You’re Just Too Good To Be True
Sofija Stefanovic visits her eighty-year-old friend Bill and suspects he’s being scammed over the internet – not for the first time. Compelled by Bill’s devastating stories of online dating, heartbreak and bankruptcy, Sofija gets drawn into the underworld of romance scams. Her investigations take her to victims, experts and ultimately to her computer, where she uses a dead relative’s photo to set up her own senior’s dating profile. In the hope of interviewing a scammer, Sofija wades into murky territory as her lies grow and her online relationships get personal. As she moves through this confusing world, Sofija finds herself confronted by questions about loneliness, love and greed.
You’re Just Too Good To Be True is a sometimes very funny and sometimes desperately poignant investigation into the dark underside of love in the digital age.

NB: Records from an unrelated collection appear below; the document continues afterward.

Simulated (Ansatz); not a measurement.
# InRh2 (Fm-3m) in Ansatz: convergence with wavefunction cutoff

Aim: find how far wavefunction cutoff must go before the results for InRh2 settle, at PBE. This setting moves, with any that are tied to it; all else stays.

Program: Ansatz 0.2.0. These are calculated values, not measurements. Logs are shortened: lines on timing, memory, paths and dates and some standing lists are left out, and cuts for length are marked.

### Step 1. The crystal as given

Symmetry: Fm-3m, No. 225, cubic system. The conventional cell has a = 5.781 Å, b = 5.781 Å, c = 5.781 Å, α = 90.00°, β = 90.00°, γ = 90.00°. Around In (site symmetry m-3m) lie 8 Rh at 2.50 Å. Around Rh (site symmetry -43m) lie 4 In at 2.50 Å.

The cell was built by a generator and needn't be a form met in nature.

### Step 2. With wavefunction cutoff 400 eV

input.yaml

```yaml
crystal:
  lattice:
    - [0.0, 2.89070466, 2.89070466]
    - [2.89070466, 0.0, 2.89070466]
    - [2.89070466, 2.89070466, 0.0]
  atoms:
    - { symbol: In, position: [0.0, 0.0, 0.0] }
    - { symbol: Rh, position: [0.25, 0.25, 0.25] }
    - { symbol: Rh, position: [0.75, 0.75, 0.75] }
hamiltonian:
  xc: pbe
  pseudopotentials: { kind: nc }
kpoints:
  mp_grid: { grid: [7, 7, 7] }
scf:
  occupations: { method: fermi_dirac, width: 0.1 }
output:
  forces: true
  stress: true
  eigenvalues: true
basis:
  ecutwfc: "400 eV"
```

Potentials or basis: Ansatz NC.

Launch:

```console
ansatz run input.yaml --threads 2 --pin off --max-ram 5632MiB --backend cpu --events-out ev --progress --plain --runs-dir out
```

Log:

‘So well done. Bill’s story is an amplification of the madness and delusion we’ve all gone through chasing love.’ John Safran
What an interesting quick poignant read. And the truly sad part is – this is not a fictionalised account, this is not a hypothetical situation, this scenario is real and is real to many many many lonely people whose only crime is wanting to be loved.
This account is so familiar – in my case – not the romance scam but the money scam. Who hasn’t had the email or the letter regarding money held in trust? So much money. A few years ago my father (now deceased) excitedly showed me a letter he had received from an overseas solicitor claiming they had millions of dollars in trust waiting for him…all he had to do was give them some personal details…. He was excited, he was hopeful, yet at the same time I knew he thought this was a scam…he just didn’t want to believe it. I looked at the letter, rolled my eyes, and said something like “Really?” That was enough said- he knew it was a scam, just like I did, discounting it out loud made it obvious, disappointing but obvious. (If it seems too good to be true it usually is – isn’t that the saying?) Thankfully the scam came in letter form – so was easy to bin and no personal interaction had occurred to draw him in to the web of deceit. When “Microsoft” called him about his computer problem – he was easily duped. They talked him through the process of putting a Trojan onto his computer (or something like that – that stole his identity, his passwords etc.) He lost all the money in his bank accounts – which although wasn’t a princely sum was irreplaceable. Worse than the theft of the cash from his accounts was the emotional damage of being vulnerable, gullible, of being duped, of being conned.
I recognise these feelings in Bill’s story – no one wants to be seen as gullible, no one wants to admit to being duped, to admit that they misjudged another….and maybe for some the drama of participating in this game is exciting regardless of the outcome?
How can a scammer do this to someone – leave them with nothing? Break someone’s heart? Leave someone emotionally bankrupt? Steal a lifestyle? Apply pressure till suicide is the only way out? The distance between computer connections seems to take the “personal” out of these crimes. This novella airs important social (and criminal) issues and discusses these problems in rational terms, in an easy to read format – there are lessons here for everyone not just the mature of years. This book struck a chord with me.